As an example, he reported that 72% of the company’s plastic packaging is “technically” recyclable, but only 53% is “actually” recyclable.

“Designing our packaging for recycling is only the first step,” Costa wrote. “There also need to be systems in place to recycle it, in practice and at scale.”

Goal revisions

Unilever has revised the goals to have lower target figures and later deadlines, which Costa described as “stretching but more realistic.”

Rather than hitting 50% virgin plastic reduction by 2025, the company has pledged to reduce virgin plastic use by 30% by 2026 and by 40% by 2028, with the same 2019 base year. To meet this target, the company will “focus on increasing our use of recycled plastic, making our packaging lighter and scaling alternative formats, materials and business models,” Costa wrote.

On the recyclability front, the company has split its goal into two groups with different deadlines, both significantly extended from the initial 2025 target. Rigid plastic packaging will be 100% recyclable, reusable or compostable by 2030, and flexibles will meet that criteria by 2035, the company pledged.

The split reflects that Unilever is far closer to its goal in rigid materials. Costa noted rigid plastics represent about 70% of the company’s total packaging, and that 87% of its rigid materials are currently designed for recyclability. The company will tackle “challenging non-recyclable components such as caps, aerosol actuators and bottle pumps,” he said.

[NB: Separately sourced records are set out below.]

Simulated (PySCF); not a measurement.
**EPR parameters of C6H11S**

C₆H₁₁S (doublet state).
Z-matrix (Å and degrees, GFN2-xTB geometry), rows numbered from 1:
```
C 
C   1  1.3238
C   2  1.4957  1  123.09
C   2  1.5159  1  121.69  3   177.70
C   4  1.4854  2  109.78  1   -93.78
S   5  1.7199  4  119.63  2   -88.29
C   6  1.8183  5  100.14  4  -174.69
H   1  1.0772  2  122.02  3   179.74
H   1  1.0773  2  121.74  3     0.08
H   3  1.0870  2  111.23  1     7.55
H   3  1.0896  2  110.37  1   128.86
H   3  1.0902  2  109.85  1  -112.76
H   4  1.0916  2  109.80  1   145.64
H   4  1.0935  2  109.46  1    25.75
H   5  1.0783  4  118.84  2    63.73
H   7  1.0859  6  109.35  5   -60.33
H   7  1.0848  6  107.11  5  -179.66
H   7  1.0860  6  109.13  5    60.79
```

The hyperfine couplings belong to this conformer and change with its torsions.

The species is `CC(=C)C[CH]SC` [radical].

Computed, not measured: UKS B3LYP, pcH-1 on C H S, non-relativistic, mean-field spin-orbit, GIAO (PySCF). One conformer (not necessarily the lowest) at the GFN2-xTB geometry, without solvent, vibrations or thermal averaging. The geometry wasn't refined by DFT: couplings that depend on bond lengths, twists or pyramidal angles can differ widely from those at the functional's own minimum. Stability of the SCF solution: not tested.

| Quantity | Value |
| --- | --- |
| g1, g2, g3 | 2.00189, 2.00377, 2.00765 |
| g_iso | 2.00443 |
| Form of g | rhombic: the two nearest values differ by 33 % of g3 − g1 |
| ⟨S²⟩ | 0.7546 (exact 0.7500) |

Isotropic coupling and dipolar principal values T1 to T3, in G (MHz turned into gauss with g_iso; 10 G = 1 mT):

On the flexibles side, Costa said the company will need to replace items like plastic sachets with alternative materials. “Compared to rigids, this will require more time, as we develop and scale new technologies,” he wrote. “For instance, our world-class team of packaging experts, material scientists and digital modellers are developing next-generation flexible packaging materials.”

Challenges drive support for government regulation

Unilever’s experience has led the company to conclude that “voluntary goals and industry initiatives can only go so far, and too often they reduce the competitiveness of those taking action,” Costa explained in the statement.

The company is therefore expressing support for government intervention, both in the global plastics treaty that’s in development, and in country-specific policies to boost recycling and reuse systems. Among those policies, Unilever is supporting EPR.

“We’re calling on governments to accelerate the implementation of mandatory and well-designed extended producer responsibility schemes, which hold businesses to account for the packaging choices they make,” Costa wrote. “They can help improve recycling systems – closing the gap between packaging that’s technically recyclable and is actually recycled – by ensuring money is invested back into waste management and packaging innovation. This in turn drives up recycling rates and the supply of recycled plastic.”

Unilever’s move to change its goal timeline was first reported by Packaging Dive, which noted experts anticipate other brands will make similar changes as 2025 approaches.